About 40 years ago the staid world of numerical analysis was shaken by the announcement of an algorithm for taking the Fourier transform in about 4*n*log(n) steps. It had been thought to require 4n2 steps and was a common calculation despite the cost. The paper by Cooley & Tukey (Math. Comput. 19, 297−301 (1965)) described a strange calculation that produced the correct results although the reason was difficult for most to understand. About 20 years ago a very short Fortran program to perform the calculation was published. I do not have that reference but the program was so short that I transcribed it to PL/I at the time and just now (2001) from PL/I to the GNU dialect of C. This program must rank near the top according to the combined attributes of short, fast, useful and obscure. Technically the calculation is for the Discrete Fourier Transform, or DFT. Here is my most recent C version. (OCaml and Algol 68 too) Here is an MP Code for 2D FFT.

A recent slogan is “A program must not only work but must appear to work”. The above program works but alas it does not appear to me to work. There are two difficulties in understanding the short program:

It recently occurred to me that there is an easy and elementary proof that the program is correct even though it sheds no light on how the program works. Program proofs usually “explain” is some formal sense the logic of the program. Not so here. If you know a little vector space theory see this for a synopsis of the proof.

The routine “fft” takes a reference to an array of complex numbers and returns when it has replaced those numbers with their discrete Fourier transform. The size must be a power of two. This proof is for the particular size, 1024, of the array. (If your array size is different you can modify and run my code.)

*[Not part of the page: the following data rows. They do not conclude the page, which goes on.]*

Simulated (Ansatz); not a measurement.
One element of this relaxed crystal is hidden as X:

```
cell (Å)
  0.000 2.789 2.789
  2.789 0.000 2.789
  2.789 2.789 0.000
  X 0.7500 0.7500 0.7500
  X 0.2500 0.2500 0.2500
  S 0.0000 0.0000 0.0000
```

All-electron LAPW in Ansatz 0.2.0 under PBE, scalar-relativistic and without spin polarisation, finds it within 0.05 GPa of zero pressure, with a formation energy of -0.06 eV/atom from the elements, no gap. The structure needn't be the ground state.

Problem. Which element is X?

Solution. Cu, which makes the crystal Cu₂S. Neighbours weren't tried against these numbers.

One prerequisite is a little theory on vector spaces, in particular a 1024 dimensional vector space over the field of complex numbers. The 1024 complex numbers that are the inputs to fft are the components of a vector in the space and so are the returned values. The transformation between input in output is linear.

I provide here a top level view of the proof here with links to elaborations of the steps. This is the only glue that holds the proof together.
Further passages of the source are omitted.